Gemma 2's 2B LoRA adapter merge is not working #869

Open LostRuins opened 2 months ago

LostRuins commented 2 months ago

1) Load the Gemma2 2B model with Unsloth - OK 2) Perform fine tuning - OK 3) Test the resulting model - OK, responses indicate fine tuning is successful 4) Save 16 bit model.save_pretrained_merged("model", tokenizer, save_method = "merged_16bit",) 5) The model is saved, however, it is identical to the base model, the adapter is not applied at all.

If the lora only is saved separately via model.save_pretrained("lora_model") it gets saved correctly, and loading it with AutoModelForCausalLM.from_pretrained works as expected. However, attempting to merge the lora adapter with the base model e.g. model.merge_and_unload() also fails: The resulting "merged" model is identical to the base model, the adapter is not applied.

Using adapters trained with Huggingface work fine, and can be merged into the base model without issue.

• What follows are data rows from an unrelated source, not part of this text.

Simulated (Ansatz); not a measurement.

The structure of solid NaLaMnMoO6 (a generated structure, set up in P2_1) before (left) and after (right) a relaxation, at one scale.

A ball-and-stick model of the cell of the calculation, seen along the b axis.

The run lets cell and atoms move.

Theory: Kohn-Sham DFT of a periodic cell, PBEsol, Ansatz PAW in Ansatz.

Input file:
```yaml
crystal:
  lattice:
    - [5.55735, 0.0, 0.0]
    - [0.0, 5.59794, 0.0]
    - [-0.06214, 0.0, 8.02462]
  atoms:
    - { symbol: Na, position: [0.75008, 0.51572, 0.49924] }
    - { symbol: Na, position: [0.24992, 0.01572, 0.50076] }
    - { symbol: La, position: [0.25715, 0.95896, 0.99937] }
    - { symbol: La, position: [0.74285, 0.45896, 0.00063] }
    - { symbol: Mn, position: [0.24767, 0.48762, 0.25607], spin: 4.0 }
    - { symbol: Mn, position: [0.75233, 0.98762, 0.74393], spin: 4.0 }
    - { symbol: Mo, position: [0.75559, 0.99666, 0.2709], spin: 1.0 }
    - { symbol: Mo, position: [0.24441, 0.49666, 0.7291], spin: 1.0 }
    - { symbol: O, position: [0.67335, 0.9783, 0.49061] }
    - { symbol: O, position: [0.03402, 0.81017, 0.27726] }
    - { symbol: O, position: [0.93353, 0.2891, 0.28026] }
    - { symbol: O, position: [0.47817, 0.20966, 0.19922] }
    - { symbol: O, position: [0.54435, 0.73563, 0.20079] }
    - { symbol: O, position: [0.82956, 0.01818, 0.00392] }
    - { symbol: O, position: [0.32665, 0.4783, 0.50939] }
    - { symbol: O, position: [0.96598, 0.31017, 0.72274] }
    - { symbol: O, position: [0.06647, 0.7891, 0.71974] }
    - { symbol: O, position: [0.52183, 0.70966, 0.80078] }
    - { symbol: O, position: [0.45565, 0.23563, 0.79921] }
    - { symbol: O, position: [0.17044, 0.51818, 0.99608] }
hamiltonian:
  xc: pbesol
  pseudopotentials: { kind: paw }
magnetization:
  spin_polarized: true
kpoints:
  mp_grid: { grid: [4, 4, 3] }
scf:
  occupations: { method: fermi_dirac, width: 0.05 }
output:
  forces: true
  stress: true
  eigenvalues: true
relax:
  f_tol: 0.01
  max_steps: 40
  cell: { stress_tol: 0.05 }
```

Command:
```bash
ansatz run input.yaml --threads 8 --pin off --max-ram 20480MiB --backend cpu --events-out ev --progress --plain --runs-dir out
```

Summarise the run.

danielhanchen commented 2 months ago

Ok that's weird its not merging correctly? I'll check

LostRuins commented 2 months ago

Thanks! Are you able to repro it?

LostRuins commented 2 months ago

Okay just a quick update: I deleted everything, then downloaded a fresh copy of https://huggingface.co/unsloth/gemma-2-2b , and then downloaded the Unsloth Lora that I made separately, and performed a merge with

base_model = AutoModelForCausalLM.from_pretrained(
        modelpath,
        return_dict=True,
        torch_dtype=torch.float16,
        load_in_4bit=False
)
model = PeftModel.from_pretrained(base_model, lorapath)
model = model.merge_and_unload()

following which the merged model seemed to work correctly, so I don't know if it was a user error in the process.

Nonetheless, you might still want to investigate, since the original model.save_pretrained_merged("model", tokenizer, save_method = "merged_16bit",) direct from colab did not work. But I think this approach is sufficient for me, so feel free to close this issue as resolved if you wish.